French Kisses – For the Beginner

Welcome to the French Kisses page.   After reading the following helpful tips, you will have the basics for how to French Kiss – and in general feel more comfortable about your overall kissing abilities.  These tips appear to be for the beginner, however, even if you’re an experienced kisser, read through these tips to get a reality check.

 Before we begin, let’s get some housekeeping out of the way.
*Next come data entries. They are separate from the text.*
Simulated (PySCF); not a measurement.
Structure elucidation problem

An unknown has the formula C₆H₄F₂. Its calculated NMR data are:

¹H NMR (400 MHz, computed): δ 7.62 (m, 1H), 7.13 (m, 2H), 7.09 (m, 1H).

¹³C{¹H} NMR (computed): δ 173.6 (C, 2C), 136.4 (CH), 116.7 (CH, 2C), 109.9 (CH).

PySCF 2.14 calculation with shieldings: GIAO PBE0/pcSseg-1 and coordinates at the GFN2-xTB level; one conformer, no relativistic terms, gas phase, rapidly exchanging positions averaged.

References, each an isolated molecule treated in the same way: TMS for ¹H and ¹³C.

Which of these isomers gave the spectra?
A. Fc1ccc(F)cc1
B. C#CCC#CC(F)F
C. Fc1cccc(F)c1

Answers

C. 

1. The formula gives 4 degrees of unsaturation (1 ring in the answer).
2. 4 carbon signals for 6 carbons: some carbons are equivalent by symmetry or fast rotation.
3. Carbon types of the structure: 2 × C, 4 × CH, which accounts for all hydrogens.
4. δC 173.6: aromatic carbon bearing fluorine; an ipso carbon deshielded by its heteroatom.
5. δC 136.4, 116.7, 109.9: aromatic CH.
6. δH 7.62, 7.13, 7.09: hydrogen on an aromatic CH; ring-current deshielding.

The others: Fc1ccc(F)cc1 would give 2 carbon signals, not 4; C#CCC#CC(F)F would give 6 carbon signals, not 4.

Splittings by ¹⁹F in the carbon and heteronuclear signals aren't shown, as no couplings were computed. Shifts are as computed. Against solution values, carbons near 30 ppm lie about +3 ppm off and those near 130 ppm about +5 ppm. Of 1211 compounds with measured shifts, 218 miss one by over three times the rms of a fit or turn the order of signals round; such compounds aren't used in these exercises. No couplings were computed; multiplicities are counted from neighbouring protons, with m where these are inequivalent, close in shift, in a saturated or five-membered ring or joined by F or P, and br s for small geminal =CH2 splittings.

First and foremost, to ensure a positive and enjoyable kissing experience, it is crucial that your breath be fresh and your tongue clean!   If you have recently eaten or had any coffee or alcoholic beverages, check your breath – it most likely needs some freshening.  The best thing is to brush your teeth and scrape your tongue, but if you are not some place where this is convenient, at the very least, use a breath mint (preferably one without sugar, as this can add to your bad breath), or pop a stick of sugar-free gum in your mouth for a quick chew before your kiss.

And, in general, since you’re going to be very close to your partner, be sure you smell good.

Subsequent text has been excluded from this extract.